The Guardian has asked a panel of authors and critics to nominate their favourite novels to make up a ‘Top 100’, and to nobody’s surprise the highest places were bagged by that well-known half-back line: Proust, Tolstoy and Joyce. ‘Reigning supreme’, as Fluff Freeman might have said, was George Eliot. Yes, Middlemarch, the supreme novel of provincial England, was number one.
Great writers, all. Yet how flat it seems. Ulysses, for instance, is a remarkable book, even if it is savoured more by writers than readers. It is long, self-consciously clever, and assumes a familiarity with the ancient world. But not everybody has the patience to last the course.
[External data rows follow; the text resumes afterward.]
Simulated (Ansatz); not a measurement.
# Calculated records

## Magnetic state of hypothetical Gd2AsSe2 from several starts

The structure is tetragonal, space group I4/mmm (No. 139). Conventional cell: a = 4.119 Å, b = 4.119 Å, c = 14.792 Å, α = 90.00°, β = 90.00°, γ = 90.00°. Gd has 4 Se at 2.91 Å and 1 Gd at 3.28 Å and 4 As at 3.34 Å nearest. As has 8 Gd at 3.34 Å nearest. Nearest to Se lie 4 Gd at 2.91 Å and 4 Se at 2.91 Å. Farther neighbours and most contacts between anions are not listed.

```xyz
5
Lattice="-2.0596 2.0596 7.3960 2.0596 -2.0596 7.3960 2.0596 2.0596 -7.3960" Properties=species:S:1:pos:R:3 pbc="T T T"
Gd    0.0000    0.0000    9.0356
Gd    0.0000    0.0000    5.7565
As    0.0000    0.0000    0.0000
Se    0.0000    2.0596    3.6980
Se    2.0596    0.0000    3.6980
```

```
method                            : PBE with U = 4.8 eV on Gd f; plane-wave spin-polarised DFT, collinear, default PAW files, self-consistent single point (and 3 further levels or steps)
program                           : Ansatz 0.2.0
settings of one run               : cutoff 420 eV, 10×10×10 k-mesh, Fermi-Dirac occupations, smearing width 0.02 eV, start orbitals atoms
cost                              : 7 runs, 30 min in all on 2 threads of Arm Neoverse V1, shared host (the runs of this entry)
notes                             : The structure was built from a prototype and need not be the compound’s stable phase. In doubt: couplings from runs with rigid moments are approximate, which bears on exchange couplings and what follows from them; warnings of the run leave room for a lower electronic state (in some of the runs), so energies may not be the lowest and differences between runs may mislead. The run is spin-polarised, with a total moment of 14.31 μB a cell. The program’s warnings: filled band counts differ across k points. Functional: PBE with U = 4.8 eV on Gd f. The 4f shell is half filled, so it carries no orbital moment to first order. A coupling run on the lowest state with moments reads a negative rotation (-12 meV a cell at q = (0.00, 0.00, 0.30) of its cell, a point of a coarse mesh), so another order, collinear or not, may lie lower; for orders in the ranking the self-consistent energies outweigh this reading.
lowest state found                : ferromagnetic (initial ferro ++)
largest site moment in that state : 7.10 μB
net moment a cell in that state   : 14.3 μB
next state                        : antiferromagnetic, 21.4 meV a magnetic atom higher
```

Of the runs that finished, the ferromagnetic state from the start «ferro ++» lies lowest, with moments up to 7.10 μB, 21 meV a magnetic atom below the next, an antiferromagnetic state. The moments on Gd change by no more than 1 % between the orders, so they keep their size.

When a ‘Hot Hundred’ finds room for Nervous Conditions by Tsitsi Dangarembga, as the Guardian’s list does, and no place anywhere for Evelyn Waugh, one wonders about the judges’ sanity
This is part of the problem with ‘approved lists’ compiled by experts. There’s no denying that we all love to show off, and that some voices are worth hearing. Yet when critical responses harden into perceived wisdom, it can end up being tiresome.
As can reading when it is presented as a civic duty rather than a personal pleasure. If we determine a novel’s value by the writer’s ethnicity or social background – as in the case of the Guardian list – it can feel like you are trapped in an undergraduate lecture room.